Biden Nominates Georgetown Privacy Law Professor Bedoya to FTC

(Bloomberg) — President Joe Biden plans to nominate Georgetown University law professor Alvaro Bedoya to be a Democratic commissioner on the Federal Trade Commission, the White House said Monday.

Bedoya, a privacy law expert who leads the Center on Privacy & Technology at Georgetown’s law school, would replace FTC Commissioner Rohit Chopra, who has been nominated to run the Consumer Financial Protection Bureau. 

Bedoya would bolster the commission’s expertise in privacy and data security, which is increasingly becoming one of its high-profile responsibilities in addition to antitrust enforcement. The agency in 2019 fined Facebook Inc. a record $5 billion for privacy violations in a settlement that the FTC’s two Democratic commissioners at the time said didn’t go far enough to protect consumers.

FTC Chair Lina Khan said in a statement that his expertise would be “enormously valuable to the Commission as we work to meet this moment of tremendous need and opportunity.”

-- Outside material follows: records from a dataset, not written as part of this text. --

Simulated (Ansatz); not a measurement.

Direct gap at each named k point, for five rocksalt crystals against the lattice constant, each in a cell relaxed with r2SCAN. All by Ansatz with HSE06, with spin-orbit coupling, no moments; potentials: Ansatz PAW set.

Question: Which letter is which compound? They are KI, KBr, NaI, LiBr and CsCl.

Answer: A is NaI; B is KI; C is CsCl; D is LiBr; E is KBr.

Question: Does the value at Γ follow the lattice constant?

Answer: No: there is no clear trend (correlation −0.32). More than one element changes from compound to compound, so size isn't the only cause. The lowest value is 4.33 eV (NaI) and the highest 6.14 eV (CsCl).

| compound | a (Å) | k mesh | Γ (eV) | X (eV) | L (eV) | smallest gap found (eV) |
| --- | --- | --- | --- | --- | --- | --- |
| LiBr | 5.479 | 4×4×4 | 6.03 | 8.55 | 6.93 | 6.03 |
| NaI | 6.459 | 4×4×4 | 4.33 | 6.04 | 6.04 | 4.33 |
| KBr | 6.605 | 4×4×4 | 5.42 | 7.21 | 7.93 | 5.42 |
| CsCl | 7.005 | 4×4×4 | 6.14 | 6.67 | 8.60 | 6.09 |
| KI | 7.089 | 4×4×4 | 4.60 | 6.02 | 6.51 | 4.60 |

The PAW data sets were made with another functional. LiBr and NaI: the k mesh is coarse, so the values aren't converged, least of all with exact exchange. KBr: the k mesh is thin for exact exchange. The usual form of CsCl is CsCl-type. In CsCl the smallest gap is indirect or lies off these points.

Privacy advocates cheered the news of Bedoya’s nomination. Tech policy organization Public Knowledge called him a “fierce advocate for consumer privacy” and applauded his work showing that surveillance and facial-recognition technology can have disparate impacts on people of color. Bedoya was one of the authors of a 2016 report on the use of facial-recognition technology by police departments and the risks posed to privacy and civil liberties.

“He’s blazed a trail in holding big tech accountable and has spent his career fighting on behalf of the powerless, particularly those in immigrant communities,” Charlotte Slaiman, Public Knowledge’s competition policy director, said in a statement.

Before joining Georgetown, Bedoya, a naturalized citizen born in Peru, was the chief counsel for the Senate Judiciary Committee’s privacy subcommittee, where he worked on matters involving mobile location privacy and biometrics and helped draft legislation, according to a biography on the school’s website.

Bedoya said on Twitter that it’s “the honor of my life” to be nominated. 

Chopra is still awaiting Senate confirmation after his nomination moved out of the Senate Banking Committee in March on a split, party-line vote.